We sat down with Jamie Windust, a non-binary model, writer and speaker, to discuss how social media helped them find their identity, the limits and power of labels, and why the key to acceptance is more empathy.

Jamie Windust is an award-winning editor and writer, as well as a public speaker, model and the founder of FRUITCAKE magazine. Through all these touch points, Jamie is engaging with online and offline communities to breakdown societal barriers and shed light on the unsettling reality non-binary and trans people are still facing in society today. To learn more, follow Jamie on Instagram @jamiewindust

Jamie, when did you first feel a sense that you wanted to push back on society’s constraints and explore who you are?

If you think about school, you’re in a uniform the first 15-16 years of your life, so you don’t necessarily always have time to explore fashion. That ability to explore for me once I finished was kind of the first step into realizing that I felt more comfortable presenting more femininely than I had prior. 

“The way I found more language around non- binaryism and genderism was through social media.”

What was that period of time like for you? Did you have a way to express how you felt?

The way I found more language around non-binaryism and genderism was through social media. It wasn’t until about 18 that through it I found the people, the language, and was able to explore it and adopt that language and identity. 

People often write-off social media as being a superficial space, but it sounds like that’s not the case for you?

No, I think one of the best messages that I’ve gotten was from someone who was from my hometown in Dorset, which is a very rural town. It was from a dad, and he was basically saying that both of his children were non-binary and that they were very thankful that I was doing what I was doing. He was very happy because he felt like he could learn from me, and that it then helped his relationship with his children.

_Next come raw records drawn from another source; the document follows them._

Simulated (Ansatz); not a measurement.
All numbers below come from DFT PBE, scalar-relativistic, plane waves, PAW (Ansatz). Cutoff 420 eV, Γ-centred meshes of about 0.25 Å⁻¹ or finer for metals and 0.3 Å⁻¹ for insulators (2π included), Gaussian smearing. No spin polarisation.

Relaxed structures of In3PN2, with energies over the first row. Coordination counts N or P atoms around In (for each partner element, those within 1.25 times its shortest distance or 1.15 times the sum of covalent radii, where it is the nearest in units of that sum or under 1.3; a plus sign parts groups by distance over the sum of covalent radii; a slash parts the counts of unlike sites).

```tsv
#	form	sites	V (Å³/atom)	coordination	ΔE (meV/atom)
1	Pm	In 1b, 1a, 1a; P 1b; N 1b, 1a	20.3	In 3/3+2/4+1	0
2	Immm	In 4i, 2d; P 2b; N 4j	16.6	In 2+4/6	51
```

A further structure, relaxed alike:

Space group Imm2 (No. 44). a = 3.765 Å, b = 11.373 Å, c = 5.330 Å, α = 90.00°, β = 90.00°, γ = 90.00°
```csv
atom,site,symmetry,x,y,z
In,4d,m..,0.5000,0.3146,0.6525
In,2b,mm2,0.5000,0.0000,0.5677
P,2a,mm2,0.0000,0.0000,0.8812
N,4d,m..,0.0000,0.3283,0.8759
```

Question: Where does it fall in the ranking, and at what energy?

Do you have to deal with a lot of haters online? How do you cope with them?

It’s really bizarre. I very rarely receive online abuse, and if I do, what tends to happen is that it’s very concentrated and it’s for a very short amount of time. In contrast, when I’ve got makeup and I’m presenting in a femme way in public, the reaction is like 99% negative. That’s why I value social media so much, because it’s like the other side of the coin.

You do a lot of public speaking and events around the UK and Europe. Are those conversations different from the ones you’re having online? 

So sometimes when I go and do these talks and the topics of these conversations are fairly palatable, because I’m talking to a new audience, I can find it quite frustrating because I feel like these aren’t the conversations that we need to be having right now. We are just kind of like, ‘this is what trans is’ and ‘this is what non-binary is’. But sometimes it’s important to just say what’s really happening right now. 

We are in a situation where there’s an obnoxious amount of transphobic press every single day. There’s a new alliance that’s just been formed called the LBG Alliance, that are basically trying to remove the T. So that’s been getting a lot of press, and it’s very difficult for trans people at the moment. 

Jamie Windust uses their Instagram (@jamiewindust) as a platform to discuss LGBTQIA+ rights and visibility.

Let’s talk about labels. How is the non-binary label different from those that have come before it?

The counter argument to being non-binary is, ‘How can you label something that is essentially about taking away labels?’ But sometimes it’s about the intention and the context of that label. The label itself isn’t necessarily bad.

For example, if you look at society’s labels, those are often labels that are placed upon people and then create stereotypes and expectations. Whereas, the non-binary label flips that and allows us to identify ourself and create a community. It’s not a label that’s given to us, and then loaded with lots of expectations. It’s actually a label that frees us from the labels we’ve been given previously.

"If you look at society’s labels, those are often labels that are placed upon people and then create stereotypes and expectations."

What do you think the future holds? Will labels ever lose their meaning?

So I personally like the label ‘non-binary’, because it gives you a community. However, I do also think that the non-binary label is only necessary because people can’t fathom the notion of living label-free. You have to kind of appease people slightly by giving them a label so that they can at least know who you are and what you are. It’s like an evolution. I think that labels will continue to merge and change. Which is quite exciting actually, because it means that in future generations the language will continue to evolve.

You express optimism for future generations. What do you think is the key to getting more acceptance of different identities today?

Empathy. It’s the most important thing. People definitely rely on the trope of, ‘this is new. I have no idea what it means.’ But it’s not new, it’s just new to you. They need to come, de-center themselves from the conversation, take their fragility away and actually listen and take what we are saying as lived experience. 

A lot of people today want to educate themselves for performative reasons, to make themselves look better. When I’ve worked with brands before and I’ve done talks, sometimes it’s very obvious that they are just doing it because they want to appear that they are woke. 

We’ve seen a lot of brands engage with the LGBTQIA+ community poorly. In your view, how can they do better? 

Yeah it’s frustrating. What I’ve started to do is make sure that the brands that I’m working with are either donating to charity or matching my fee to a charity, employing non-binary or trans people on set and briefing everyone about pronouns. 

“People definitely rely on the trope of, ‘this is new. I have no idea what it means,’ but it’s not new, it’s just new to you.” 

I work really hard to make sure that it’s accessible, but it’s difficult. Marginalized identities working with brands is only ever going to continue. But brands aren’t reaching out to anyone from the community until they want to put them in the ad. I would rather be reached out to chat about how behind the scenes can be better and how the structure of brand campaigns can be better, rather than trying to change the system as the face of it.